My recollection of the page daemon's inactive scan is that an unmapped inactive page with PGA_REFERENCED set is moved to the tail of the inactive queue. That should suffice.

A thing to keep in mind is that when we prefault a mapping for pages (that are likely to be sources for future COW faults) we do not change their page queue or set PGA_REFERENCED because we don't want speculative, non-demand mappings to appear as though an access has been performed. So, if we don't do something to the page, it could too easily be reclaimed.

This revision now requires review to proceed.Mar 8 2018, 5:47 PM
markj marked an inline comment as done.Mar 8 2018, 5:48 PM
markj added inline comments.
sys/vm/vm_fault.c
714 ↗(On Diff #40078)

Right, I forgot that we simply requeue an unmapped inactive page if references are found during a scan.

I have to prepare for my lecture. I'll think about this some more later.

This revision is now accepted and ready to land.Mar 8 2018, 9:02 PM

Dequeue the page before temporarily disassociating it from its object.

We need to keep the dequeue for optimized CoW faults: otherwise the page
daemon may encounter a queued page with no object, which it is not
prepared to handle.

This revision now requires review to proceed.Mar 11 2018, 4:06 PM

Have vm_page_replace() assert that the new page is dequeued.

Since mnew must not belong to an object when vm_page_replace() is
called, it must also be dequeued.

This revision is now accepted and ready to land.Mar 11 2018, 5:03 PM
sys/vm/vm_fault.c
669 ↗(On Diff #40165)

I'm having second thoughts about this approach. The reason being that the mapping check by the page daemon is based on the object's ref count. It accurately tells you when a page can't possibly be mapped but not vice versa. Backing objects in a shadow chain will pass the test, and so we will dubiously reactivate the source page of a COW fault at some later point.

Before talking about implementation, do we agree that the following describes the desired behavior for COW faults?

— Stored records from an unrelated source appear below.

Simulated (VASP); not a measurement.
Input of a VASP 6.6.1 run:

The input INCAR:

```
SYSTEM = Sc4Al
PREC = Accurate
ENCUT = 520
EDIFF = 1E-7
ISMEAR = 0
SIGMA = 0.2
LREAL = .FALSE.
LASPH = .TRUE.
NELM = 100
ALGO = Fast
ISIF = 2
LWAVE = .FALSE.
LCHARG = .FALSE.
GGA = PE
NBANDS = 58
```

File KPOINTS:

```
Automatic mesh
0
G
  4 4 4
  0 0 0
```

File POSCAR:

Suppose that the page was active. I think it's okay to deactivate the page, as we have previously done. If the page is actually mapped (read-only) and accessed by another process, the page daemon will reactivate it, because the object's ref count will be non-zero and pmap_ts_referenced() will return a non-zero value. In fact, with the exception of pmap_remove_pages(), because we set PGA_REFERENCED whenever we destroy a mapping with the accessed bit set in the PTE, the page will be reactivated even if it is not still mapped by this other process at the instant that the page daemon examines the page.

Suppose that the page was inactive. I think that requeueing the page suffices, and this requeueing can be deferred to the page daemon. As described in the active case, the page daemon may actually discover that the page is actually mapped and accessed by another process, and so it may actually reactivate the page.

In D14625#307878, @alc wrote:

Before talking about implementation, do we agree that the following describes the desired behavior for COW faults?

Yep, I agree that the behaviour you described seems reasonable.

In D14625#307878, @alc wrote:

Before talking about implementation, do we agree that the following describes the desired behavior for COW faults?

Yep, I agree that the behaviour you described seems reasonable.

Then, I'm going to retract my original support for the PGA_REFERENCED-based solution, because that will lead to page reactivation when we want the page to be requeued in the inactive queue. Do you have a plan for merging r330296 into HEAD?

In D14625#308095, @alc wrote:

Then, I'm going to retract my original support for the PGA_REFERENCED-based solution, because that will lead to page reactivation when we want the page to be requeued in the inactive queue. Do you have a plan for merging r330296 into HEAD?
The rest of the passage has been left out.